[Date Prev][Date Next][Thread Prev][Thread Next][Date Index][Thread Index]

shorter names for TeX fonts (Re: Future of the `Karl Berry Font Naming Scheme'...)



Melissa O'Neill wrote:

> Lets get some points straight. More than 21% of the files on CTAN do
> not use 8+3 names. Some of the standard TeX/LaTeXfiles (e.g. lcircle10.tfm)
> are not 8+3 names. In the realm of fonts, 237 of the 560 EC fonts on CTAN
> do not fit into the 8+3 naming scheme.

Speaking as someone who sweated blood getting file names in the Malvern package
to fit into the 8.3 straitjacket, I think this is a shame, especially for
"standard" files like the LaTeX and EC ones.  The problem is that people using
modern operating systems forget unfortunates trapped on older ones and just
can't be bothered making their packages that can be used by them.

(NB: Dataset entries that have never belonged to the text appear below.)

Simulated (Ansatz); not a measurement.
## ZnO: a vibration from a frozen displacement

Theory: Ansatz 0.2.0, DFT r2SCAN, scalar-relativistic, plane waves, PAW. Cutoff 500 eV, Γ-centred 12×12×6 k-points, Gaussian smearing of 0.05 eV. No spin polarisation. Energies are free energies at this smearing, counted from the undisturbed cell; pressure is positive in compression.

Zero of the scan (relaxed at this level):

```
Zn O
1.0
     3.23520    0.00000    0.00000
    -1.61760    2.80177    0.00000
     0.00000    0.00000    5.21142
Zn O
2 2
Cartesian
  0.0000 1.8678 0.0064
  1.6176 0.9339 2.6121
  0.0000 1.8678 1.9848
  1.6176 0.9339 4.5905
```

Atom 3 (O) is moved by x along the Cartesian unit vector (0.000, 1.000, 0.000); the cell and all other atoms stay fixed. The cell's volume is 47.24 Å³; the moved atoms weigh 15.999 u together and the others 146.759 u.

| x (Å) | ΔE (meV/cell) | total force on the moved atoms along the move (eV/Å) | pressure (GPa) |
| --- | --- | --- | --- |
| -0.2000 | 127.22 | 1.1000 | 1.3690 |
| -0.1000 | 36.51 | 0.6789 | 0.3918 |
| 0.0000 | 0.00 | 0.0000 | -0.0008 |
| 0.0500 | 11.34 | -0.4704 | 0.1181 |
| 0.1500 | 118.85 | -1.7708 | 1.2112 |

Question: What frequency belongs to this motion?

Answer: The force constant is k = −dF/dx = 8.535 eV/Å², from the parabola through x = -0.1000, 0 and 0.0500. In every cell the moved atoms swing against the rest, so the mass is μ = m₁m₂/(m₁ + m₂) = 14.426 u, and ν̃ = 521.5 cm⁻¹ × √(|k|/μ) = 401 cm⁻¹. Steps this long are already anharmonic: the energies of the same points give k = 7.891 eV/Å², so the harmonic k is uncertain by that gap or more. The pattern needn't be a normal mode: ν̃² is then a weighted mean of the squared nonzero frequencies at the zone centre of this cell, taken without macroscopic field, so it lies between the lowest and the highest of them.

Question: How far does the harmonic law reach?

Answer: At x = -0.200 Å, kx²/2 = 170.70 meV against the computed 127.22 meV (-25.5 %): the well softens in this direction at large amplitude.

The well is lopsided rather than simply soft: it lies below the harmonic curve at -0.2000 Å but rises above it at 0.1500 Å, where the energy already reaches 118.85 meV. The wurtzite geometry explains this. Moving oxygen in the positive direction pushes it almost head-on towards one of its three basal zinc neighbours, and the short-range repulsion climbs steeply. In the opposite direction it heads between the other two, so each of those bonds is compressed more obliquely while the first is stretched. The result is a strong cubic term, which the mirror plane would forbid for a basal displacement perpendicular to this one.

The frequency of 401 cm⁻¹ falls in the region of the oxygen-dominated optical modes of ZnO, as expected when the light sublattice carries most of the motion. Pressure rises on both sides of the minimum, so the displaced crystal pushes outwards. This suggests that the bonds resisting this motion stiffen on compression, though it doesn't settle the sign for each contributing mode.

Font-mapping, if implemented sensibly, would make standardized 8-letter font
names a non-issue, if it weren't for TDS.  Perhaps TDS (the TeX file directory
standard) has been forgotten now, but when I was last involved in serious
TeX-hackery, the goal was to make a system which could be written on an
ISO-9660 CD-ROM and used as-is on almost any platform.  Hence 8-letter names
for all files in all packages were required.

The only excuse for the cryptic names used by the KB scheme was that it was
intended to fit into 8 characters.  It fails because of various things, one of
which is the reserving of letters to represent things that usefully could have
been combined with others.

For example, the foundry letter wastes 1/8 of the name on unimportant
information.  While it is true that Adobe Garamond and Stempel Garamond are
different, this is a feature only of Garamond and Caslon and a few others; for
most fonts (including all ITC fonts) versions from different companies should
be interchageable.  So we could combine three letters into a 3-letter family
code, increasing the number of possible families by almost a factor of 36.  In
cases like Garamond, different variations would have different codes.  For
fonts like ITC Avant Garde Gothic and its clones, there would be one code.

Similarly, the weight and width codes could have been combined in one letter;
this saves almost a whole letter on average (since occasionally the width is
omitted).

The encoding, while being obligatory, was omitted from the original definition
of Fontname, hence has a set of obscure two-letter suffixes, and occasionally
requires more than one of these.  Let's replace that wholesale with a
two-letter code at the end of every name.  That gives 1296 (36**2) possible
encoding codes, enough to include all the Chinese and Japanese fonts (in which
each row of has its own font, ergo its own encoding).  Then we ennumerate the
various options.  The result is that all the 9x and 8x suffixes are compressed
into one 2-letter code.  (I did actually make a start at such a registry, by
the way, including codes for all the fonts I could find on CTAN, even the
Klingon ones.)

Some variants, like small-caps, old-style-figures, etc., really define
variations on the encoding, not different styles of font.  Therefore we could
usefully eliminate these suffixes in favour of slightly increasing the possible
number of encodings.  All the variations on encodings like old-style figures,
small-caps etc., are given separate codes (there will be separate codes for
OT1, OT1+small caps, etc.).

On the subject of spurious variants, ones like "informal", "sans" and "serif"
aren't properly style variants but really families within a super-family.  That
is, Stone Sans and Stone Serif are two separate (but related) families, rather
than members of a single family.  (This interpretation is consistent with their
PostScript names, by the way.)  Similarly, we would interpret CMR and CMSS as
separate families within a CM super-family.  We can therefore eliminate these
suffixes in favour of a larger number of families.  Since we have room for
46656 families (36**3), we can afford to use three codes for the Stone families
instead of one.

Between these two we have eliminated most of the "style/variant" letters that
extend KB names for quite ordinary fonts to eleven letters or more.  But the
fixed-size portion of the name would be 3+1+2 = 6 characters, leaving only two
characters for the design size or more variant letters.  And we haven't
included slant yet.  Ouch.

Still, design size could just about be done in one letter if we don't mind
limiting our choices.  Here's a simple scheme.  Codes 5, ..., 9 represent 5pt,
..., 9pt.  Codes 0, ..., 4 represent 10pt, ..., 14pt.  Codes a, ..., y
represent 15pt, ..., 39pt.  Fonts with no design size use z.  (A more complex
scheme might allow codes for popular sizes like 48pt, 60pt, 72pt by doing
without all the values up to 40pt.)  Remember that design size is less often
varied these days; most people seem to prefer using magnification.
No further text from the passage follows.